A blog of endless curiosity
The Boston Globe recently posted an article ‘Are we Asking the Right Questions?‘, about the importance of questioning, and doing it well.
Here’s a little excerpt, I highly recommend reading the whole article, however.
” It [asking a question] requires stopping to think about what we’re trying to find out, what the person we’re talking to might know, and what words we should use to coax them into helping us. Donald Rumsfeld infamously said in 2002, in reference to the Iraq war, that there were “known unknowns” as well as “unknown unknowns,” or “things we do not know we don’t know.” The statement was mocked at the time, but in fact it reflects the difficult abstract reasoning we all engage in when we’re trying to fill gaps in our knowledge. Being good at asking questions is the art of identifying those gaps, sorting them, and figuring out how to fill them. ” (Neyfakh, L. 20 May 2012, The Boston Globe).
As someone who finds it incredibly difficult to ask personal questions of friends, and who is hoping to go into social research, this fascinates me. Perhaps one of the things I struggle with most when questioning friends are assumptions – having a highly active imagination, I imagine my guess at what the answer will be is exactly what the answer will be. Most often, if I actually grow enough balls to ask the question, I am delighted and surprised to be wrong. The Boston Globe article says that studies have shown kids were wont to ask about 40,000 questions in the years between 2 and 5, and that the reason many of us stop asking questions is that as we grow older we assume we know most stuff anyways. I think probably those social constructs ‘politeness’ and ‘etiquette’ probably have a lot to do with this too. How many times have I foregone knowing more about a friend out of fear I would be considered rude? For fear of stepping outside the cultural boundaries of appropriateness? The answer would be: Many.
As crappy as this may be for my deeper connection with humanity, it is so much more crappy when assumptions and etiquette get in the way of deeper understandings of culture. Last week I had a rather brilliant anthropology lecture about Community Based Natural Resource Management (CBNRM) projects in Zimbabwe, specifically in Kanyemba. The lecture was conducted by Fernanda Claudio, whose Phd was done in the area.
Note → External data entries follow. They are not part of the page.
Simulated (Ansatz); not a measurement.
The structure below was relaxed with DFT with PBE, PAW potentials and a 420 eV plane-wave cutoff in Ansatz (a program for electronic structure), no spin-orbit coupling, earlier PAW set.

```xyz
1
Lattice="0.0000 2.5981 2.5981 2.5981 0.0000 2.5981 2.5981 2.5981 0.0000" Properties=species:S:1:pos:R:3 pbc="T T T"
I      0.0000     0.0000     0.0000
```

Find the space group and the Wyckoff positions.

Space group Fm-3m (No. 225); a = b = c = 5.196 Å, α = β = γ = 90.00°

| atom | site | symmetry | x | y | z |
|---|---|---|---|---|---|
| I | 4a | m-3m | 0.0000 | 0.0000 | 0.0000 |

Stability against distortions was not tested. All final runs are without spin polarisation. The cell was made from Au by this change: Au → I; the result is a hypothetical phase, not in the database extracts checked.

The idea was that the community of Kanyemba rented their hunting grounds to private tourism and safari businesses, giving up their own rights to hunt large game and net fish, in return for a percentage of earnings, meat from wildlife culled/hunted, and eradication services when problem animals interfered with the Kanyemba people’s homes and livelihood. As you can imagine, there were some issues. Firstly, when this program was negotiated, the people of Kanyemba were not engaged in commodity markets – so how would they have known what questions to ask about how commodifying game animals would impact them? Secondly, there was an assumption of a harmonious community built into the program. Implementers did not scope the area to determine power relationships. There were deep historical divisions between tribal groups which were not understood or accounted for in the program. As the program progressed, decision making power increased the already strong hold of the Chikunda people over the two other tribes (Korekore and vaDema) living in Kanyemba, since the committee was comprised entirely of Chikunda men. Had better questions been asked before the program was implemented, the roles of the marginalised groups in the community might have been better understood, and benefits distributed more evenly. Perhaps the third most important question that was not asked was what livelihood skills would the program provide to replace the skills of hunting, fishing and gun-making that would be lost over the next generations? And another: what should they do if the private companies stopped coming to pay for the privilege of shooting animals at Kanyemba once these skills were lost?
It’s interesting with development and livelihood programs that the question that never seems to be asked (but which seems central once you think about it), is: for how many generations is this expected to support a community? And what happens when it no longer does?
It’s become so obvious to me that it’s incredibly important to deeply question everything, and not to make assumptions. You can see why the Boston Globe article hooked me: “On a recent Friday morning, a classroom of teenagers at Cambridge Rindge and Latin School broke up into small groups and spent an hour not answering questions about Albert Camus’s “The Plague.” It wasn’t that the students were shy, or bored, or that they hadn’t done the reading. They were following instructions: Ask as many questions as they could, and answer none of them.” (Neyfakh, L. 20 May 2012, The Boston Globe).
Best. Class. Ever. QED.
Consanguineous Note: You can read more about Kanyemba’s CBNRM in Fernanda Claudio’s publication: The CAMPFIRE Scheme in Zimbabwe during the 1990s: Local Responses to Community Conservation”, in South Pacific Journal of Philosophy and Culture, Vol. 9. Port Moresby, PNG. pp. 50-68.